Wednesday, May 14, 2008

people are watching me

Okay, I need to stop watching goddamn Lost because it is turning me into a paranoid conspiracy theorist. I had to venture out today to get an oil change and I was waiting to get on the highway and took note of the car in front of me. It was an Infiniti G35 or whatever and the passengers were two men with business shirts on. I know, it's riveting but stay with me. I went and got the oil change ( along with a heads-up about a freaking NAIL in my tire, thankyouverymuch) and I went to Lowes to get grout. When I was getting off the highway to come home, I happened to notice the car in front of me. It was an Infiniti G35. Upon futher inspection, I saw that it was the SAME one from before and still contained two men in business shirts. What does this mean, you ask? That is the same question I asked myself as I waited for the dang light to change and I concluded that it means absolutely nothing. It's a random coincidence. BUT IT'S STILL WEIRD.
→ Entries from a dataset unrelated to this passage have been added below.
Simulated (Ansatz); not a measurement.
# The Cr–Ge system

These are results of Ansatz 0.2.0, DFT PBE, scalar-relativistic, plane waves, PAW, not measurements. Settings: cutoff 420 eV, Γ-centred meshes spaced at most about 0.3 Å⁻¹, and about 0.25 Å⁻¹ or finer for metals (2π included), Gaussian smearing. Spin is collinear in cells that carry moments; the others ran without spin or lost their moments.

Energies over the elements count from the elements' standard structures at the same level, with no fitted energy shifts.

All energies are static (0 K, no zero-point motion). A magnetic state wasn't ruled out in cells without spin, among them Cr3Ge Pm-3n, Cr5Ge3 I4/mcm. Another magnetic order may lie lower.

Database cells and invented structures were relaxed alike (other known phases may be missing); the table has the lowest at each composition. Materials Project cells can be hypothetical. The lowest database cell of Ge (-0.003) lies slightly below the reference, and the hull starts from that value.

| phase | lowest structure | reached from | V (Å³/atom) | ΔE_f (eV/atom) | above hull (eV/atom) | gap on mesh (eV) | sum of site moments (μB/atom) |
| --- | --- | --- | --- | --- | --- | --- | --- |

On a related note, just to further demonstrate my paranoia, the other day I got an email from DHL saying that a package had been sent to me from someone called E. Reynolds. I don't know any E. Reynolds and the prospect of a package from that person was alarming. Jeff pointed out that perhaps it was a graduation present but I reminded him that I do not know any E. Reynolds so why would a random person send me a package via DHL?! I tried to track it but nothing came up which just made it worse. I figured that I would get a big box with a head in it or some shit. Great. That's just what I need. A bloody head. Anyway, I freaked out on it a bit and then forgot about it until Jeff called me yesterday. This was the convo:

Jeff: Hey remember the mysterious DHL package you were worried about? You know, the head you are supposedly getting in the mail?

me: Yes, I am aware of this.

Jeff: Well, your sister tracked down the package.

me: "gasp" REALLY?! Who the hell sent it?

Jeff: Well, your sister said the info was "TJ Low Body" and it IS from an E. Reynolds.

me: WHAT THE HELL?! A body?

Jeff: Um yeah, remember the Turbo Jam Lower Body workout DVD you bought on Amazon Marketplace the other day? Yeah hon, you do the math.

me: "silent pause" I guess that means there's no severed head, huh?

And he stays married to me. That's the real lesson here. Not that I'm paranoid over receiving severed heads in the mail, it's that he understands this about me and still loves me.

I'm still keepin' my eye on that Infiniti, though.

4 comments:

Anonymous said...

Indeed you do seem a little paranoid. I can see how a lot of Lost could do that to a person. I will say, I was wondering if there was a weird planetary alignment or something after several weird sightings in a row last Saturday. First, I drove by a Grimmace. Yes, the large, purple, Barney-like creature. Granted, it was in front of a McD's, but still, has anyone seen an actual Grimmace in front of a McD's waving since 1978? I waved back. Then, about 20 minutes later, I'm in a store waiting to check out and a little girl a few registers down in line with her mom just stood there and peed all over the floor. She just peed and then her and her mom paid and left, and it took several minutes too long before anyone came out to clean it up. While everyone stood and looked at the pee puddle. Then about 20 min. after that I was driving by city hall in the loop and there were about 25-30pp on the corner there protesting Scientology. They had homemade posters such as "honk if you think Scientology is a cult". I honked. It was just odd and I have no idea why they were in that spot on that day. Nor do I know why some of them were swilling tall-boy beers while doing it. That made it rather funny. Then further down Delmar as I'm looking for a place to park, I see a group of young men walking down the sidewalk, all wearing the same outfit and these weird and sorta creepy Asian-guy masks. Their shirts were red with a gold symbol of some sort on the left lapel. Sort of Star Trekish. They were just walking and their masks were smiling and it was as if nothing was awry. Then, coming out of the store only 15 min. later, the freaky Asian crew DRIVES BY ME. On my side of the street. After they had just been walking the opposite way only 15 min. before. That freaked me out a little and I started feeling paranoid, wondering why I'm attracting these freakish experiences, and IN A ROW. I also wondered if there were multiple groups of these freaky, smiling pseudoAsians around town, and if so, do they come in peace? So I waved at them as they drove by, and they waved back and they didn't hurt me or accost me. And then I went home so as not to push my luck any more.

Amy, Jeff and the kimchis said...

Jesus Mother Earth. That's a whole lotta weird all in one sitting. I do think that there has been some kind of planetary kookiness at hand. Things have just been really weird. That's the only way to describe it.

Gwen said...

Amy: Jeff truly is the best straight man in the world for you! You two kill me!

Lara: That was a whole lotta weird in one afternoon! "Pee puddle" cracked me up.

Allie said...

Oh! I thought I was the only person who freaks out about packages/certified letters I'm not expecting. Phew!